Why “the Aye is 51, the Nay is 48,” not “Ayes are 51, Nays are 48”?
Solution 1:
The syntax you heard could be construed as the result of an elision, for example of "vote" or "vote count":
The aye [vote count] is 51; the nay [vote count] is 48.
That elision, in turn, may have been prompted by the reading of an electronic display. Hypothetically, that is, the Senate Legislative Information System may provide the Secretary of the Senate with a display showing the number of "aye" and "nay" buttons pressed by senators when voting. The Secretary (or clerk) may then read the electronic display out loud. The counts may even be labeled "Aye" and "Nay" on the electronic display, thus reinforcing the elision and so the use of singular syntax.
For background procedural information, see "Roll Call Votes by the U.S. Congress"; see also "Quorum and Vote" in "Procedures of the United States Congress".

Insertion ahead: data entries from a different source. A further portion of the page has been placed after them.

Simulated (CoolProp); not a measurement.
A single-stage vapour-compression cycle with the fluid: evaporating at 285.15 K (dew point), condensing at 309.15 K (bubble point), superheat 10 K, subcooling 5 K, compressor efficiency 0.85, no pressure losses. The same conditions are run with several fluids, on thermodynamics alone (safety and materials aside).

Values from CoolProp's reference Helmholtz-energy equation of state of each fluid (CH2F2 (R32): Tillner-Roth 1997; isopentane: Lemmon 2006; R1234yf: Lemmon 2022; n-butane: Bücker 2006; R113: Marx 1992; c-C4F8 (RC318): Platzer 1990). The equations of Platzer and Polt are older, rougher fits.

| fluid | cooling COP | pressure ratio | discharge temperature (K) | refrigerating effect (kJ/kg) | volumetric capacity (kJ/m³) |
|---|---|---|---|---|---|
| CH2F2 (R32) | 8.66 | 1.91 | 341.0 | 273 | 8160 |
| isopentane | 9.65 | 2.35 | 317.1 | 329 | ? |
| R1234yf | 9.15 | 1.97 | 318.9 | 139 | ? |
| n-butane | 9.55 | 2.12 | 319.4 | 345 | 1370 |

More generally, however, underlying linguistic processes condition fluent speaker understanding of singular syntax and the corresponding absence of plurality markers for what would ordinarily be countable nouns. Those processes are described in detail in, for example, the 1980 paper "Nouns and Countability", by Keith Allan. The abstract of his paper provides an adequate summary:
The customary disjunctive marking of lexical entries for English nouns as [± countable] does not match the fact that the majority can be used both countably and uncountably in different NP [noun phrase, ed.] environments: this binary opposition is characteristic not of the nouns, but of the NP's which they head. Nevertheless, nouns do have countability preferences; some enter countable environments more readily than others.
Thus, although I hesitated a bit over the syntax you encountered, I did not, finally, register it as incorrect or nonstandard. The nouns 'aye' and 'nay' appeared in an environment that enabled me to readily construe them as uncountable despite their "countability preferences".